One cause of trepidation with Like A Dragon: Infinite Wealth is just how big a departure it is from the Tokyo-life simulator of the earlier titles. Most obviously, of course, that it’s not even in Kamurocho or Yokohama- this time, Ichiban and has fled to the other side of the Pacific and gone to Hawaii.
It’s hard to really understate how diametrically different these settings are- instead of the dark and neon-lit streets of Kamurocho, Honolulu is bright and sunny, but not in the same concrete way that Yokohama was in the last game.
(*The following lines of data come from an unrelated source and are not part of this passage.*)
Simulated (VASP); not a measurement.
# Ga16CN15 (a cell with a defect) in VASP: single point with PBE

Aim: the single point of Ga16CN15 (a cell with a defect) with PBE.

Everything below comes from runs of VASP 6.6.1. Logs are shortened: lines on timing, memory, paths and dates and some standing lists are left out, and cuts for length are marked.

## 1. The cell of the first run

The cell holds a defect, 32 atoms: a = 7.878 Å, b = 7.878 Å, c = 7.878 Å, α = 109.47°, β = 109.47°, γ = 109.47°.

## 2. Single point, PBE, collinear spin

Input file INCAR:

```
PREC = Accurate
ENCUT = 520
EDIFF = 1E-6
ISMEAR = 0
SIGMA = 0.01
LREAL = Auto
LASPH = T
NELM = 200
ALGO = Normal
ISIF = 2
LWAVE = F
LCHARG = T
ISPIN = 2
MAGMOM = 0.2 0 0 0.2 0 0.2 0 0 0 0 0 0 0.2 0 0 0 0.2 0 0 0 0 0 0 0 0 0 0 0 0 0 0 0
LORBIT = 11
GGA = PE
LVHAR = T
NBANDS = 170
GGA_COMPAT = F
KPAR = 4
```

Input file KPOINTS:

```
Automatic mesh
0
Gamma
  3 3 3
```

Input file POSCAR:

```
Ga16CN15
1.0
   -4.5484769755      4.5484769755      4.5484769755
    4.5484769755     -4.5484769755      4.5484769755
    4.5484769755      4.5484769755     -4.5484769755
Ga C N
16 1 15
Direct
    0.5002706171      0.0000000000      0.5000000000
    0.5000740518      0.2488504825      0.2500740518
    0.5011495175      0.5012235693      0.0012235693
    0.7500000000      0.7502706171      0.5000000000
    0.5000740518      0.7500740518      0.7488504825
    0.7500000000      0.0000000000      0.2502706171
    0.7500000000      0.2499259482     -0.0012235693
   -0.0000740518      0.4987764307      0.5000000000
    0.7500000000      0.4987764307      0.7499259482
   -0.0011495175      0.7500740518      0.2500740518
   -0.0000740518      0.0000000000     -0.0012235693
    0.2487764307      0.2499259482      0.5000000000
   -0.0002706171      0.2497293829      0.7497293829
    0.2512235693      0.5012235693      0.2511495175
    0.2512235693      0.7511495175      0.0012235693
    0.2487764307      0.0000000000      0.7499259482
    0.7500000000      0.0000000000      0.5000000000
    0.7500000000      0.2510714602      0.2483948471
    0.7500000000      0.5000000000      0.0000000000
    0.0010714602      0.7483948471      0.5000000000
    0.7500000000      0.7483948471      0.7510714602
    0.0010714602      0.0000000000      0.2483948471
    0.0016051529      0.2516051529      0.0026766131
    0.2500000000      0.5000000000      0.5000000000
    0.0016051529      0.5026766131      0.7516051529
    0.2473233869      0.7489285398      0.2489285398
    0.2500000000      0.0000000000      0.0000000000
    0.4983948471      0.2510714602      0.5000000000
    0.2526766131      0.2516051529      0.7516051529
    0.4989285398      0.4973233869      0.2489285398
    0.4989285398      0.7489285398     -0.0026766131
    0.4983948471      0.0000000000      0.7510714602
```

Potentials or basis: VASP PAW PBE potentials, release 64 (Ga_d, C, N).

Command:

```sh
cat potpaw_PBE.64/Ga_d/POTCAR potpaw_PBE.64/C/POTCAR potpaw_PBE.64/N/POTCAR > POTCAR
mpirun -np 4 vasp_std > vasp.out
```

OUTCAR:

And yet, that Ryu Ga Gotoku magic remains- we got to try a hands-on at Indonesia Comic-Con, where part of the experience included photographing weirdos wearing girls’ panties on their faces as they did bizarre stunts. Why? I’m not entirely sure, and that’s the RGG Studio magic at play. It’s almost like an infinitely weirder Pokemon Snap, which seems almost entirely the point considering the series first entry as a JRPG included a totally-not Pokedex for collecting weirdos.
The Honolulu special even includes the people themselves- while most of the people still speak Japanese despite being a whole ocean apart from Japan, it’s fun to hear English among the barks of random thus you fight. It’s new, it’s weird and it’s delightful.
Unleash The Dragon
The demo also included some brief combat sections. One more point of concern with the gameplay in Like a Dragon: Infinite Wealth was the addition of Kiryu Kazuma as the game’s second protagonist. What was supposed to be a baton pass has evolved into a sick handshake, and the game now has Ichiban and Kiryu both rocking out in the game’s JRPG format.
I gotta say, I’m glad that the turn-based combat is back with some tweaks. Actually letting you reposition slightly during your turn is really fun, and helps sell that little bit of brawler flavor the Yakuza series previously had. It’s still quirky and weird like having Ichiban grab a bicycle to replace his normal attack if he’s next to it.
Of course, where the magic is really at is with our Dragon of Dojima himself- while Ichiban’s cast of weirdos all act like his party did in the last game, Kiryu’s got a rep to live up to- and boy does he deliver. Rather than try to make him fit any one particular RPG archetype, it looks like RGG’s decision was Kiryu should just literally play like Kiryu, which means being able to swap between his three fighting stances just like in the old games.
The stances even feel pretty big in changes too- Rush Style lets him attack twice in the same turn and move around more, while Beast is more for offense, all the while while Yakuza Style acts as the in-between. He plays unlike any other character in the game and absolutely steals the show for it, not unlike those JRPGs where there’s a character designed to break the game’s internal ruleset.
Oh, don’t think I was being hyperbolic about breaking the game’s rules either- Kiryu can quite literally break the rules of the game, smashing apart the JRPG UI and turning the game into a classic brawler. It’s such a neat little bit of fanservice that’s more than just a throwaway level- it’s a baked in part of his moveset. I could have easily seen this just be a cinematic special move the same way every Job had them in 7, but having Kiryu’s real-time beatdown be part of his kit instead feels like a very special kind of love.
I’m not gonna lie and said I wasn’t one of those people originally worried that the success of Yakuza: Like a Dragon was going to put pressure on RGG Studio to keep things safe. In just our short hands-on with the gameplay of Like A Dragon: Infinite Wealth we’ve seen that this might very well be their weirdest title yet- adapting a completely new locale into that same RGG flavor of weirdness that we’ve all come to know and love.